Saturday, May 11, 2013

Leaping

In less than two months, I will not be employed full time. It’s a slightly terrifying idea, but a step I’ve seen the Lord clearing the way for over and over as I’ve walked forward.

I talked with a friend about it a few months ago. I said something like, “I’m going to take a leap and leave this job to pursue other things.” He asked what I would be doing. I said I wasn’t quite sure, some things had fallen into place but much hadn’t. He said, “Well, I guess it wouldn’t be leaping if you knew where you were going.”

Photo courtesy of: http://francescakotomski.com/
That’s the thing about leaping. Knowing exactly where and how you’ll land is not guaranteed.

When I took my current job, I gave a handshake commitment to stay in it three years. That was a big deal for me. Since college, I hadn’t been in one place or one job for more than two years. When year 2.5 rolled around, I was getting pretty itchy. I’d been there a long time. I began to do a little bit of looking around to find out what other jobs were out there that I might be qualified for. And then, right about the three-year mark, my boss died and the University decided to change its name. Personally or professionally, it was not a good time to make changes.

So I stayed through year four. And it’s been a good job. I love the team I work on and I believe in the place I work for. What more could you ask for?

The intersection of gladness and hunger.

Frederick Buechner wrote in Wishful Thinking: A Theological ABC that, “The place God calls you to is the place where your deep gladness and the world’s deep hunger meet.”

I haven’t found that place yet. And the conclusion I’ve come to in the past months is that I’m not going to when I’m working in a full-time job that keeps me insanely busy, creatively depleted, and emotionally over-invested. It’s a good job, but it is not the right one for me in the long run.

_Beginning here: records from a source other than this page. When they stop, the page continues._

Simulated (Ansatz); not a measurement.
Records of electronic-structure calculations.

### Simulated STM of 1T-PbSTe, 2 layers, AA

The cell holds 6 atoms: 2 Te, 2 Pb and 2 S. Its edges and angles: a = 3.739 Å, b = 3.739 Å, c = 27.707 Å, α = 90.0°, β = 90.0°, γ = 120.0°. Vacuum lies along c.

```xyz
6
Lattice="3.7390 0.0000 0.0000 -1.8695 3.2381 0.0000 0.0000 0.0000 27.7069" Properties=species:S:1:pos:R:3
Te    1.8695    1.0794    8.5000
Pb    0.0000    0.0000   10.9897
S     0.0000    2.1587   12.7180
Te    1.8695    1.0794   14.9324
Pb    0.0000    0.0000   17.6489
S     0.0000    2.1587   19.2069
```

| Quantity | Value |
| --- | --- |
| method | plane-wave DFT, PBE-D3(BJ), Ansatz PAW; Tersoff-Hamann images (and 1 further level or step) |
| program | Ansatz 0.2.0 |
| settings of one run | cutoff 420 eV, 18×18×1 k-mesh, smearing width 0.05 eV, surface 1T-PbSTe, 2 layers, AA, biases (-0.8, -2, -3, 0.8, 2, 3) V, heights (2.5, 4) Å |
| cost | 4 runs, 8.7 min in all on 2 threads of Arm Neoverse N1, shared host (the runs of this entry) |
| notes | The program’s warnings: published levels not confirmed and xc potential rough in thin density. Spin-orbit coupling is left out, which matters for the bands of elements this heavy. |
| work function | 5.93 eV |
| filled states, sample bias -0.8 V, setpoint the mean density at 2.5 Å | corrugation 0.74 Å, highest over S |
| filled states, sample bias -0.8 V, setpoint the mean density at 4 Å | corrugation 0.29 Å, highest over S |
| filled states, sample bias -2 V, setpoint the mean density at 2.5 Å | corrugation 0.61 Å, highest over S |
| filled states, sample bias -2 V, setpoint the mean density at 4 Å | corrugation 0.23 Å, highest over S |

So I’m leaping. I’m stepping out and exploring my options. I’m picking up freelance editing and writing work, I’m teaching adjunct, and if need be, I’ll find something part-time to fill in the gaps (one does, after all, have those pesky things called bills).

But for the first time in a long time I’ve ceased striving. When the panic of the unknown rises, I place it into God’s hands and know He will carry it. He’ll make the connections that need to be made – I’ve been watching Him do so already.

As I leap, will you do something for me? Will you pray with me and for me that God would show me the place where my deep gladness and the world’s deep hunger meet? I’m closer to that place than I used to be, but I know I haven’t yet quite found it.

Oh, and if you know somebody looking for an editor or proofreader, would you point them my way? Thanks.☺

Thursday, May 09, 2013

Bent Branches, Straight Baselines


It’s been just over a month now since spring began – slowly this year in Philly – coming at us in fits and starts. I think it has actually arrived now, though there are still one or two trees that are only just leafing out. But the azaleas and the dogwoods have bloomed, so I think it’s really spring.

This slow spring has drawn my attention more than once – trees that often bear the bright of yellow-green in March still showed their naked limbs well into April. It was as if they wanted to say, “See, here’s my structure. These are my bones. You may not have noticed them this winter when your eyes were cast to the ground watching for ice patches. Look up now; see my angled boughs.”

At the beginning of April, my friend David posted a short piece on his blog titled simply, “On Baseball.” In it he quickly and poetically examined the architecture of a golf and baseball, finishing with these words:

Baseball unites heaven and earth: it inscribes a pattern of clean lines, orbs, and diamonds upon the dust from which we were formed and in which we toil, and the lush green in which we find rest. Upon that heaven-and-earth field, prodigal sons set out on barren base paths; and we watch and wait to see if they will make it back home.

The words arrested me. I love clean lines. I love the straight, the symmetrical. There is beauty in a ballpark. But as the trees bared themselves, I had the realization that straight lines are a rare thing in nature. The Creator’s beauty meanders more than man’s.

And when we humans create without the assistance of our man-made tools, our creations are meandering things too, the image of God creating in the pattern of God. As I began to think it through, I realized that the straight lines and measured curves of architecture echo the straight lines and measured curves of the heavenly throne room – and our ideals of beauty find their fulfillment in the descriptions of that place.

Somehow, we find ourselves caught in the middle, loving both the bent branches and the straight baselines. Caught between heaven and earth. Redeemed yet human. Prodigal sons looking for home.

My first inspirations on this topic formed themselves into an essay for The Curator, the web publication of the International ArtsMovement for which I am now serving as an Assistant Editor.

David’s continued thoughts on the topic have been manifested in a second blog post where he says kind things about my Curator essay and much better things of his own.